On Sun, Nov 03, 2002 at 01:37:19AM -0500, Alexander Viro wrote:
> > In other words, it would actually make perfect sense to have
> >
> > -r-sr-sr-x 1 nobody mail 451280 Apr 8 2002 /usr/bin/sendmail
> >
> > mount --bind --capability=chown,bindlow /usr/bin/sendmail /usr/bin/sendmail
>
> *blam*
>
> Congratulations with potential crapload of security holes - now anyone
> who'd compromised a process running as nobody can chmod the damn thing
> and modify it.
>
> And that is the reason why suid-nonroot is bad. It creates a class of
> binaries that can easily give you a root compromise if one of them has
> an exploit - even if that one is never run by root.

This is solved by some implementations of POSIX capabilities by
zapping any capabilities if the executible is modified --- just as
some Unix systems zap the setuid bit if the executable is modified.
It addresses specifically the problem that you've raised.

- Ted

2002-11-04 14:44:19

by Theodore Ts'o

[permalink] [raw]
Subject: Re: Filesystem Capabilities in 2.6?

On Sun, Nov 03, 2002 at 09:49:10PM -0500, Jan Harkes wrote:
> For several years, I have had only one suid root binary on my system.
> All other 'setuid' applications are simply symlinks to this binary.
>
> $ ls -l /bin/ping*
> lrwxrwxrwx 1 root root 14 Nov 18 2001 /bin/ping -> /usr/bin/super
> -rwxr-xr-x 1 root root 15244 Nov 18 2001 /bin/ping.suid
>
> There is a a nice configuration file that is used to decide whether to
> use suid or setgid, which parts of the environment to drop/keep. And all
> of this based on the user, the time and any other conditions I would
> like to enforce.
>
> Now super does not (yet) support capabilities. But it shouldn't be too
> hard to modify it so that it forks, drops capabilities, (possibly change
> the euid to the original user?) and exec the actual binary.

This sounds like the right way to go. I do hope the configuration
file includes an SHA checksum of the secutable. And to avoid race
conditions, there really ought to be a new system call, fexecve(2)
which takes an open file descriptor instead of a pathname.
(Unfortunately, we're in feature freeze now, so that will have to wait
until 2.7.)

Failing that, though, /usr/bin/super should really check the
permissions starting from the root of the entire pathaname, and fail
the exec if any of the containing directories are writable by a
non-root user. (And of course, the executable should not be writable
by a non-root users for the same reason.)

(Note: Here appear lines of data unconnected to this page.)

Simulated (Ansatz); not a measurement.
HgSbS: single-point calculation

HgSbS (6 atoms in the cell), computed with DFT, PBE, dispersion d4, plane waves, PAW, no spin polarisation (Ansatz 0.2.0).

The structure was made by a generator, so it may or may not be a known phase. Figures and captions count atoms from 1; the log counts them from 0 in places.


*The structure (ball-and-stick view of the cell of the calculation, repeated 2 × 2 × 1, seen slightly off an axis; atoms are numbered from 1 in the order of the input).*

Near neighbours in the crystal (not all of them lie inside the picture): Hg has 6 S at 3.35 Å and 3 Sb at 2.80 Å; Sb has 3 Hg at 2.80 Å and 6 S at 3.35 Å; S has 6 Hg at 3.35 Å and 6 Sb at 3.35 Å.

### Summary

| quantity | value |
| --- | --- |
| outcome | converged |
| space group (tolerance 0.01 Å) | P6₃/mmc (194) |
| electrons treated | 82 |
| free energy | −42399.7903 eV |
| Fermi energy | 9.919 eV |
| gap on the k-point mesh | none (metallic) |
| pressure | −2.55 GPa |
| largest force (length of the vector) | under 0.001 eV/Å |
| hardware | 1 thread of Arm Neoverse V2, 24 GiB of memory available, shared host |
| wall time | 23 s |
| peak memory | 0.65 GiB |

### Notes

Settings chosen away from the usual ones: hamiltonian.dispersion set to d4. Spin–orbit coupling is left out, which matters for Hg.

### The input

With these checks, though, adding support for capabilities in
/usr/bin/super sounds like the right approach. It doesn't require any
kernel changes (well, fexecve(2) would be nice, but it's not strictly
required). There is of course a slight performance penalty associated
with the use of the helper program, but the start time of most setuid
root programs probably isn't a performance critical concern.

- Ted

2002-11-04 15:05:19

by Alan

[permalink] [raw]
Subject: Re: Filesystem Capabilities in 2.6?

On Mon, 2002-11-04 at 14:50, Theodore Ts'o wrote:
> This sounds like the right way to go. I do hope the configuration
> file includes an SHA checksum of the secutable. And to avoid race
> conditions, there really ought to be a new system call, fexecve(2)
> which takes an open file descriptor instead of a pathname.
> (Unfortunately, we're in feature freeze now, so that will have to wait
> until 2.7.)

execve /proc/self/fd/n ???


2002-11-04 14:54:44

by Jesse Pollard

[permalink] [raw]
Subject: Re: Filesystem Capabilities in 2.6?

On Saturday 02 November 2002 12:47 pm, Linus Torvalds wrote:
> Clearly inode numbers are a bad way to handle it, but I don't think inode
> attributes are that great either. I would personally prefer directory
> entry attributes, so that the same file can show up with different
> behaviour in different places.

So how would hard links be handled? Ignore the capability specified for
the file?

> I think it was a mistake to have permissions be part of the inode in the
> first place, but that's UNIX for you. A direntry-based approach is _so_
> much more flexible, and doesn't really have any downsides.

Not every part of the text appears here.